Tuesday, September 6, 2011

Financial Peace Revisited by Dave Ramsey

Financial Peace Revisited is the first of two books that I have purchased and plan to read from Dave Ramsey. Just over a week ago, I mentioned that this book is an updated copy of the original bestseller called Financial Peace. Well, that's sort of true. This book is actually updated, but it is still almost 10 years old. That fact is probably the main reason I might tell you not to read it. It seems very outdated. In a landscape of financial information that changes ever year, the illustrations in this book seemed mostly obscure to me. for instance, at the very beginning of the book, he writes about the negative financial situation of our country. If only he knew then what it is now. He writes,
"The nation's situation is only a reflection of our own personal inability to 'just say no' to ourselves. Our failure to get control of financial matters in our personal lives will have to be rectified before we can demand accountability from elected officials. Our spoiled Congress is only a reflection of our spoiled selves." (7)
As I read that, I wondered what he would write today? The good news is that we might just find out. As I was reading this book, I talked to someone with Dave Ramsey Ministries and they told me that they are working on an updated version of this book.

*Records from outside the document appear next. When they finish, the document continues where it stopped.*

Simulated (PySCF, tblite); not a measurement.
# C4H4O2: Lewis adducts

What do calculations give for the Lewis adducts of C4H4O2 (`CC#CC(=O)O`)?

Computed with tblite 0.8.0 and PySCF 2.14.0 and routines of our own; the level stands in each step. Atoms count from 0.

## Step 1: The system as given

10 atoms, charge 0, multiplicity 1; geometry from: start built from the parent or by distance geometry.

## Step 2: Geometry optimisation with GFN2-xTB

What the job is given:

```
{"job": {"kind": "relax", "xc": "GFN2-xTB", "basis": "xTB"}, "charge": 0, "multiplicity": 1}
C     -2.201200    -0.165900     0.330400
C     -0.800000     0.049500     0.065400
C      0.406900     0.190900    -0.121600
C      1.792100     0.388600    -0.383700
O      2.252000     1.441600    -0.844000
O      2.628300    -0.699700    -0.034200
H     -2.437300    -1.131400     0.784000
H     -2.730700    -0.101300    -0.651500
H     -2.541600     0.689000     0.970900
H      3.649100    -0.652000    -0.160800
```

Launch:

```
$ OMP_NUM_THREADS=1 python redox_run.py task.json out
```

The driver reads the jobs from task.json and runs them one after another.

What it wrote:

That's the bad. But here's the good. Here is why you should read it. While the illustrations and the numbers are probably outdated, the principles are NOT. This was Ramsey's first book that sort of put him on the market. It is mostly his story, but it can be your story as well. It is how he had everything, lost everything, and slowly gained everything back. It was how he established financial peace in his own household. And it mostly has to do with controlling your spending, eliminating debt, and saving for the future. It has to do with saying no to the present wants so you can have peace for the future needs.

What I have found in reading this book is that he is really good with the one-liners. Some of them are old sayings that he has resurrected or things people have told him in the past. They are funny and make a point. Take some of these for instance:
"Avoid the lifestyles of the rich when you are not rich." (55) 
"You must figure out what your actual income is and then proceed to live far below that mark." (55) 
"The best way to get rich quick is to not get rich quick." (60) 
"In order to get out of debt; quit borrowing more money." (90) 
"Saving is like planting an oak tree. You cannot keep pulling it by the roots to check its progress." (116) 
"The safest way to double your money is to fold it over once and put it in your pocket." (128) 
"If you cannot explain it to someone else, you should not buy it or invest in it." (139) 
"Our children are going to model our handling of money." (214)
Towards the end of the book, Ramsey gives his baby-step process on how to have financial peace.

  1. Pay minimum on everything until you get $1,000 in savings.
  2. Implement the debt snowball, and pay off all personal debt except your home.
  3. Save the rest of your emergency fund (3-6 months of your expenses)
  4. Save 15% of your gross household income in retirement plans
  5. Start college funds
  6. Pay all the extra you can scrape together to pay your house off early
  7. Save, save, save

Of course, there are caveats on each of those steps. For instance, I wonder after reading this book what he would say if your employer offers a matching retirement plan. I would probably suggest you do not wait until step 4 to take advantage of it, since it will be free money to you. Saying that though, it is too easy for us to make things too difficult. In many ways, following these steps make it easy for us. We can make things too complex when in reality we are masking our desire for more stuff. Maybe it is time for us to stop and look at our finances.

I look forward to reading Total Money Makeover, which is coming up soon on the reading plan.

Question: Have You Or Anyone You Know Ever Effectively Used This Plan?